Instead of ignoring blockchain, financial organizations are scrambling to leverage it for their own benefit. I’ve talked about how it’s currently a horse race amongst some of the biggest banks on the planet, and today was no exception.
We learned of their latest attempt at breaking ground: a consortium of fifteen banks are working with The Depository Trust & Clearing Corporation (DTCC) to use a blockchain-based system for trading credit derivatives.
What we know is that DTCC is building a cloud-based distributed ledger, aimed specifically at its credit derivatives trade and information warehouse.
While 14 of the banks involved are unnamed, British multinational investment bank Barclays is known to be involved in the trial.
Lee Braine of Barclays was quoted saying, “We are pleased to be working with DTCC, our partners and colleagues on this exciting project to bring distributed ledger technology to life in a demonstrable way that will enhance efficiencies and lower costs and risks for the industry”
Here is what you need to know:
You probably haven’t heard of DTCC. It’s alright, neither have I. And yet, DTCC processed over $1.61 quadrillion in securities transactions in 2017.
Think about the potential of disrupting even 1% of that figure. It’s certainly possible given the archaic infrastructure DTCC is using.
Even still, they process over 95% of all credit derivatives globally. They serve a the transaction and settlement point connecting hundreds of banks and financial organizations across the world.
But, as we know, any centralized conduit is ripe for disruption by a distributed ledger, especially one that is faster and more secure.
To their credit, DTCC have chosen to embrace blockchain as a nascent technology instead of ignoring it.
However, they are simply trying to replicate their existing warehouse model on a blockchain. It’s the same uphill battle we’ve seen play out over and over this decade: newer technology moves faster than old methods trying to adapt. Why was Amazon able to completely demolish the brick and mortar retail industry? Because they didn’t have to try and retrofit an existing solution or method. They simply needed to improve upon it.
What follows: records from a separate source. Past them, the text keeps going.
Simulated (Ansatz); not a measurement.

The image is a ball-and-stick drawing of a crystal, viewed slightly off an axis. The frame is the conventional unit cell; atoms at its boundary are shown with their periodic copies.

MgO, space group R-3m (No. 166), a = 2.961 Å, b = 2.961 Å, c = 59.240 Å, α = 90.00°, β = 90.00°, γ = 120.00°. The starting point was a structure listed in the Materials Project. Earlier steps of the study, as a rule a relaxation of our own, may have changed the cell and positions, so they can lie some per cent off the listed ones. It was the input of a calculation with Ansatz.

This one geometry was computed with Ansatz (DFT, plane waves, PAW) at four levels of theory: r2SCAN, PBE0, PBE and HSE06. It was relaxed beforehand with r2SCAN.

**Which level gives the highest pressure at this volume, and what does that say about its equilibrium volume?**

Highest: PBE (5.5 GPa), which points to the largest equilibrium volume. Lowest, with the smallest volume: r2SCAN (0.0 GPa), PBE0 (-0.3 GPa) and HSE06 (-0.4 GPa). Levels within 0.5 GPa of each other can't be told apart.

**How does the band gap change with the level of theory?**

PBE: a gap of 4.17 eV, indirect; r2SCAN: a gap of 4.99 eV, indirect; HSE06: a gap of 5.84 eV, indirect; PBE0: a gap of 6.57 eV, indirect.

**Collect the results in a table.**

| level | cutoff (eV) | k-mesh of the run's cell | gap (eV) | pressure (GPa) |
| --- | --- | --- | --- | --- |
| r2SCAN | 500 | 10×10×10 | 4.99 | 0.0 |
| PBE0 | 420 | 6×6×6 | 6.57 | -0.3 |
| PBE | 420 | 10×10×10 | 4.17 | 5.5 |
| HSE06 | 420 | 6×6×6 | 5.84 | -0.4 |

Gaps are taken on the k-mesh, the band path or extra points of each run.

So, when it comes to what DTCC is doing, they are ripe for disruption because they simply are approaching this from a corporate perspective: lower costs by retrofitting the current system instead of building from the ground up.
This represents a huge opportunity for the entrepreneur able to challenge the DTCC’s monopoly. We’re still years away from any serious contender, but nonetheless the fight is very real.
What excites me the most is that this is just one industry of many that blockchain is suitable for and disruptive of.
I hope your seatbelts are fastened. We’re in for a big decade ahead.